What type of corrosion do you have now?

What's the pipe made of, what's the product and phase gas, liquids or both, what are the impurities (of corrosion contributing substances & concentrations) and whats the temperature?


BP's case is an unregulated gathering system pipeline. They don't have to do anything except stop spilling the stuff... well, so far they don't have to do anything else. I expect that'll change.

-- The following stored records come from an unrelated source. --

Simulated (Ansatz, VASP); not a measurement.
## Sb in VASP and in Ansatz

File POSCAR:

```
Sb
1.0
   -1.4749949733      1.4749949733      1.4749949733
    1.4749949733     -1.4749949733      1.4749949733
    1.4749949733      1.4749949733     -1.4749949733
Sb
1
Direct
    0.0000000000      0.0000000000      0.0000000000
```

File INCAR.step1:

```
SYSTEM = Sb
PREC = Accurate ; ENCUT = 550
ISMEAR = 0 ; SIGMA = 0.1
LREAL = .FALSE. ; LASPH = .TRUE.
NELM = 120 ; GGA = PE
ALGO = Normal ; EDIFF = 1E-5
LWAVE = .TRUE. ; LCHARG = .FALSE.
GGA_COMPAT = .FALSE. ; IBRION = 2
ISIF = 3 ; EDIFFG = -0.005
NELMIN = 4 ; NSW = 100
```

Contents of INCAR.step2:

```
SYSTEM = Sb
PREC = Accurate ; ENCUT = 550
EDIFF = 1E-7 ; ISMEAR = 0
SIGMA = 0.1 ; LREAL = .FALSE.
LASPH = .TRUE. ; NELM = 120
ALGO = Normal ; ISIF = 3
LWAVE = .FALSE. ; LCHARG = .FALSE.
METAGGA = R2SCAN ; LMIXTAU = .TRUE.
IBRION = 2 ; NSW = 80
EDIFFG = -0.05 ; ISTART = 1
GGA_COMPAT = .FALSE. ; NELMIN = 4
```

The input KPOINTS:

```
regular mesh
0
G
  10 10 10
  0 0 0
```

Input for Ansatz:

Going the Big Inch! [worm]
 
True, but their basic rationale was the the processed oil didn't corrode the pipes, hence no need for pigging and that ultrasonic survey was good enough.


TTFN



 
They're rationale is without apparent flaw, as far as the CNN crowd goes. Pure oil does not corrode pipes. Its the salt water, sulfur, co2, microbes and the rest of the crap that comes from the wells that eats them up. Not to mention that the break was in the gathering system, which by definition (and coincidently(?) also the regulation starting point) is before the treatment plant and pump station. However, even at the treating plant, they probably just dewater some and degass a little and zip... straight into TAPS.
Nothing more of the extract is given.